Despite being in its prime target demographic, I never got into Dragon Ball. As a young, action-loving, Toonami-watching kid, for whatever reason I never gave much consideration to the adventures of Goku and friends. I dabbled here and there in DBZ, and through cultural osmosis I know the basic progression of the show. However, I know next to nothing about the original series – the earliest adventures of Goku. So I decided that it was time to change that, and read the first few arcs of the Dragon Ball manga.
What I Read: The first 16 volumes of Dragon Ball, comprising all the “pre-Z” stuff. I read the Viz translations available through the Shonen Jump app. This comprises a few arcs: The initial search for the Dragon Balls, the first Tenkaichi Budokai tournament, the Red Ribbon Army arc, the second Tenkaichi Budokai tournament, and the Piccolo arc.

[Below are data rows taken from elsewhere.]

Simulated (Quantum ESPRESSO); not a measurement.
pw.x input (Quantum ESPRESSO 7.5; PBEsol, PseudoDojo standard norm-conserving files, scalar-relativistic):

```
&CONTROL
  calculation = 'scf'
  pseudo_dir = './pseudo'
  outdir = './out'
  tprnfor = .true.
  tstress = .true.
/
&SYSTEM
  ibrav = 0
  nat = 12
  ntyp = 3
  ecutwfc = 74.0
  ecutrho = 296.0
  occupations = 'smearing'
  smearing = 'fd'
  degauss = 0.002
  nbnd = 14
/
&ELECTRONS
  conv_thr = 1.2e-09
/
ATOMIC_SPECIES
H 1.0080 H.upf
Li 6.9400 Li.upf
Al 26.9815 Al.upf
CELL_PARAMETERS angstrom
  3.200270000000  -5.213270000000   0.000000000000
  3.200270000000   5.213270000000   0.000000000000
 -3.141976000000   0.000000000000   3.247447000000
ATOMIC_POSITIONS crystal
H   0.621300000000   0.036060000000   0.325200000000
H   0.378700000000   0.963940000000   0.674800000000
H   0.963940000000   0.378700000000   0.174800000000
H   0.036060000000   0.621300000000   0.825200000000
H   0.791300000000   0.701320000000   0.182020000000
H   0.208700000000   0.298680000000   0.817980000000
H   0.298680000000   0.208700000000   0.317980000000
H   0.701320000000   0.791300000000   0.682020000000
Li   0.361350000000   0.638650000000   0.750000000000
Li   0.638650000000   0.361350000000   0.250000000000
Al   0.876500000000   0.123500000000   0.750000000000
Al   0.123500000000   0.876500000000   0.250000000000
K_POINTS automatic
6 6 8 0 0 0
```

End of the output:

My Thoughts: I was excited to finally dive into the series. Dragon Ball is a legendary series in the anime canon, and although most attention is heaped on the later arcs in the “Z” era, I was curious to learn more about Goku’s initial adventures.
But overall I found… I didn’t have much reaction?
Dragon Ball is largely an adventure series written and drawn by Akira Toriyama, starting in 1984. It begins with a young boy with a monkey tail named Son Goku meeting Bulma, who is searching for seven legendary artifacts called the Dragon Balls. When brought together, they summon the mighty dragon Shenlong who will grant any wish. The first couple of volumes of the story entail the initial search for the Dragon Balls, with Goku and Bulma racing to collect them all before the Emperor Pilaf. Along the way, Goku and Bulma meet a variety of characters – the pig Oolong, the bandit Yamcha, the Ox King and his daughter Chi-Chi. The series is loosely inspired by the classic Chinese story Journey to the West, with Goku in the role of the mighty Monkey King.
Each of these adventures happens very quickly, and the Dragon Balls are brought together by the end of the second volume. Rather than a dramatic climax, the first wish from the legendary Shenlong turns out to be a gag. This was one of the weaknesses for the manga for me, particularly early on: It’s very much a gag series, with much of the gags being sexist jokes about ogling women.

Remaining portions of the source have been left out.